Commonwealth Shorts gives emerging writers and directors an opportunity to make a film that highlights issues affecting them and their communities.
The first round of films was produced in 2013 by filmmakers from the Bahamas, Barbados, Canada, Kenya and New Zealand. At the start of the project we announced an open call for short film ideas, across the Commonwealth. From 800 entries, eight ideas were selected for further development. Treatments for both drama and documentary, they explored issues of migration, indigenous rights and same-sex relationships.
We entered into an intensive process of development with the eight filmmakers. Within a year, five films were produced by local teams in each originating country, in partnership with Commonwealth Writers, B3 Media and CBA Worldview.
The filmmakers met for the first time at a private screening of the finished films in Auckland, New Zealand, in association with Documentary NZ Trust and with support from the New Zealand Film Commission. The films were premiered Bristol Encounters Film festival in the UK in September 2013.
One of the films, Auntie, made by Lisa Harewood in Barbados, has inspired the creation of the Barrel Stories Project, launched in April 2015. What started out as a small outreach component to the film has become a multi-year, cross-platform digital storytelling project that records and shares the experiences of Caribbean people who have been affected by the issue of parental separation and migration. As migration continues to be both a political and social issue, the interest in the film and project only increases. This year, Auntie has screened somewhere in the world every month, including Beijing, Trinidad and Toronto. In March there were four back to back screenings in New York. Lisa has been invited to speak at colleges and universities, where the film is being used as a teaching tool. She’s also sat on panels, spoken at literary festivals, and presented at academic conferences.

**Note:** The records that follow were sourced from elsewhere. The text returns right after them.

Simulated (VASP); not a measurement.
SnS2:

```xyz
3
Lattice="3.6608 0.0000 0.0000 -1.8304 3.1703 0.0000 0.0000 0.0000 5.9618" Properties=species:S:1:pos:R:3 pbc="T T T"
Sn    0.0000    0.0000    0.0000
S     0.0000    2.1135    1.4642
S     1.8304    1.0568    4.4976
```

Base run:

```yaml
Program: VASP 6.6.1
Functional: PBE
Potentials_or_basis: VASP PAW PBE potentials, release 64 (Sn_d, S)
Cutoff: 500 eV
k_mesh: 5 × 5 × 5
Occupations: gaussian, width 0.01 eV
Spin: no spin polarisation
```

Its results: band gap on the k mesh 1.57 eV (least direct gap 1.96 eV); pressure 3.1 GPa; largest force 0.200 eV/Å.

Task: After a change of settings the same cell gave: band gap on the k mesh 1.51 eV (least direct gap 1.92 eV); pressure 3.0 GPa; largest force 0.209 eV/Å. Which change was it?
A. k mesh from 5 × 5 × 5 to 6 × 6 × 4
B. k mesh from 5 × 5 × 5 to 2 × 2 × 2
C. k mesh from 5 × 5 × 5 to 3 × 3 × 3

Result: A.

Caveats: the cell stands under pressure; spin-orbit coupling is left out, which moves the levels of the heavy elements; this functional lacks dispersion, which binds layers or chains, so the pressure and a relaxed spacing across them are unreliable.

“In all this, the space in which I have been most deeply affected is in the living rooms of the people who share their ‘barrel stories’ with me. It is there that I have seen the healing that can take place by empowering someone to tell their own story”, Lisa Harewood, writer/director, Auntie.
This year we launched the second round of Commonwealth Shorts which begin their development process in July. We’ll be working with local partners in the Pacific region to produce six films from the Pacific Island States, made by new writers and directors based in Tonga and Papua New Guinea.
“It’s been wonderful working with Commonwealth Writers and B3 Media, developing our local story with expertise and empathy from like-minded spirits from way across the waters. Just feeling part of a bigger international family gives the story a lovely weight."